Primary, Secondary or Tertiary – All Processes Impact The Client

“Secondary and tertiary do not imply unimportant”

Every process a business performs has an impact on the client, regardless of how it is prioritized.  When we are engrossed in our day-to-day lives, it is easy to get caught up in our own mind space, task lists and email responses; forgetting perhaps, that our work effects others and is part of a larger process, system and ultimately a deliverable to the client.

When considering an organization, we tend to think in terms of what types of products and services the entity provides and attach a preconceived prioritization of its processes.  This prioritization is amplified by the way we are taught to think about organizations as we catagorize companies into various segments such as manufacturer, whole sale, retailer and professional services.  Whirlpool Corporation, for example,  triggers thoughts about appliances such as washing machines.  Manufacturing processes come to mind as its primary or core process.

The tendency to catagorize and prioritize work performed occurs inside our own organizations.  Depending on the products and services the entity produces and where we reside on the organizational chart, processes get identified as primary, secondary and tertiary.

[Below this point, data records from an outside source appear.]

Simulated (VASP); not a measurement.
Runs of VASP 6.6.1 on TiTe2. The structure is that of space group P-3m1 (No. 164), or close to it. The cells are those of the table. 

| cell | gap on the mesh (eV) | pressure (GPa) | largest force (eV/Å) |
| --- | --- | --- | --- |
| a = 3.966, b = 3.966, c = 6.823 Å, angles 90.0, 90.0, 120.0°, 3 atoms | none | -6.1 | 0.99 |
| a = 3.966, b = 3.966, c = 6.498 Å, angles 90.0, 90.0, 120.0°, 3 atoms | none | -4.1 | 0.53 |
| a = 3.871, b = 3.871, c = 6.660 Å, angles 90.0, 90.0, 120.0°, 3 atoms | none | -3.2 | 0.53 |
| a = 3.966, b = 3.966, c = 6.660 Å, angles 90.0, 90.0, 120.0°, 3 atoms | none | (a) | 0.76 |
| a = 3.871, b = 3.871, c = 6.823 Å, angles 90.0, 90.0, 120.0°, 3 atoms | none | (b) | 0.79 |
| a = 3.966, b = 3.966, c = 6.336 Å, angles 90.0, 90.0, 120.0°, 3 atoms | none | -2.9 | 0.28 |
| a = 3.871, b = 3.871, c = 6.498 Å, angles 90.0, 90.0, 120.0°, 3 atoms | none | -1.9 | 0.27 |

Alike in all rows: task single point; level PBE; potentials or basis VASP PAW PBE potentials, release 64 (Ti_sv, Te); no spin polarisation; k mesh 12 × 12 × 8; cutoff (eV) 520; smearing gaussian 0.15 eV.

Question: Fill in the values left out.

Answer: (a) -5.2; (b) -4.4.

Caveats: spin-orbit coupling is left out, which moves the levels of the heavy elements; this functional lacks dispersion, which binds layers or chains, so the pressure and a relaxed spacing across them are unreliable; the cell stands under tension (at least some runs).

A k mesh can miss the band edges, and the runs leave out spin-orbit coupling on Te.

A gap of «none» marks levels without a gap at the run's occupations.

However, the business entity is a whole organization whose purpose is to provide value to its client. Each process creates deliverables, either inputs into the next process or an output directly delivered to the client.  For example, a product’s features are shaped from information about the client gathered from marketing processes. Those features are incorporated through engineering processes, executed through manufacturing processes, sold through sales processes, delivered through distribution processes and invoiced through accounting processes.

Each of these processes impacts the client by how well these processes are performed. It is important to correctly process an invoice; clients would like to be billed acurately.  Likewise, clients would like their preference incorporated into products and services.  While processes may need to be prioritized for planning, resource allocation and improvement efforts, the ranking a process receives does not designate it as irrelvent to the client.